Thursday, September 11, 2008

Guest Post by Richard Baldasty

September 11, 2008: 50th anniversary of the death of Robert Service, bard of the great and far north, poet of deep, abiding cold, minstrel of miners and outlaws, romancer of lands unforgiving and beautiful in their vast defiance of puny humans upon them. Robert Service came to North America from his native Scotland looking to make his way in the New World. He succeeded beyond the wild dreams of any gold seeker. Those popular and sing-song rhymes were not great literature but they were, and remain, superb entertainment. He took snapshot photos with words. Many a reader who wouldn't have wanted five minutes actuality in the Yukon couldn't get enough of the book-by-fireside version of it Service provided. His was a one-man National Geographic band.

And what did the frugal Scot do with the wealth his writing brought? Why, took it with him to France. The deflating fact of it--Robert Service died September 11, 1958 not on the marge of Lake Labarge where they cremated Sam McGee but at his summer home in France. Unlike his characters, he was no unshaven outsider but the husband of a fair Parisian, long accustomed to the sweet life. And when World War II necessitated his departure from France, why he spent the war years safely in Hollywood, the Dream Factory.

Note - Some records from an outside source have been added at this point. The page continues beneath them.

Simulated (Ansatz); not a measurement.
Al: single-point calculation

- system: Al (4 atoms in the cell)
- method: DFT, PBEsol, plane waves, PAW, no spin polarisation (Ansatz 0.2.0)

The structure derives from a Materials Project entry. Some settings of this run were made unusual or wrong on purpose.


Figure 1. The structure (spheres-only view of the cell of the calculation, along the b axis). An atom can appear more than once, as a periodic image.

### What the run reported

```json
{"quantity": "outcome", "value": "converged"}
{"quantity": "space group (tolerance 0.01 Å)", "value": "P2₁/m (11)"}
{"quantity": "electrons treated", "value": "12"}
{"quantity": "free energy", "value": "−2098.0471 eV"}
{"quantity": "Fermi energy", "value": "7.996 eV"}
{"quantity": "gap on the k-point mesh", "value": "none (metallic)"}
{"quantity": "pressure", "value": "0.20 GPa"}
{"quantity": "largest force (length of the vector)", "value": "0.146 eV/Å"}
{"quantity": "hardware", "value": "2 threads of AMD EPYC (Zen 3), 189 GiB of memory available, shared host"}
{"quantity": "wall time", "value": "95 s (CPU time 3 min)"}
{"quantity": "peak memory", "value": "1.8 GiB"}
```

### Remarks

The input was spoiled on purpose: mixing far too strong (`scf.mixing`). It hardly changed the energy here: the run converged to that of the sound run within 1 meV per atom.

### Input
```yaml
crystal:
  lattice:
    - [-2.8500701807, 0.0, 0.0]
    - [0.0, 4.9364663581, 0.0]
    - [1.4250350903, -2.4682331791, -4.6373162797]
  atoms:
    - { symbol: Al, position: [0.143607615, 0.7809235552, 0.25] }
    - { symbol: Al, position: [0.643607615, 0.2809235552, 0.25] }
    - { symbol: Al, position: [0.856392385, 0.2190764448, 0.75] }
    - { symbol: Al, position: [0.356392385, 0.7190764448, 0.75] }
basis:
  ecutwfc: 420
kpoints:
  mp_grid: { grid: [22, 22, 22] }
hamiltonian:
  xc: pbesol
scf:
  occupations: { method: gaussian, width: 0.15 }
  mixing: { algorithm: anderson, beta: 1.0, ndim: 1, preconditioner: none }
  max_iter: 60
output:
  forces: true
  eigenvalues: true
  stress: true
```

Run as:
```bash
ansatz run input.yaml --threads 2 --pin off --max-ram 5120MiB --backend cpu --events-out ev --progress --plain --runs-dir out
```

And so we observe with mixed emotions the golden 50th of his departure. But there's no question what he'd have thought about Paul and his journey. It would have deserved immortality in poetry. It's a story with all the Service materials: determination, individuality, a dash of the absurd (why this?), loneliness, distance, the hero small yet magnificent in his smallness amid the mightly elements. "Get down to bedrock and meet people": Service said that was his credo. Huzzah for Paul. There are fine things done in the land of the midnight sun by the man who holds the road.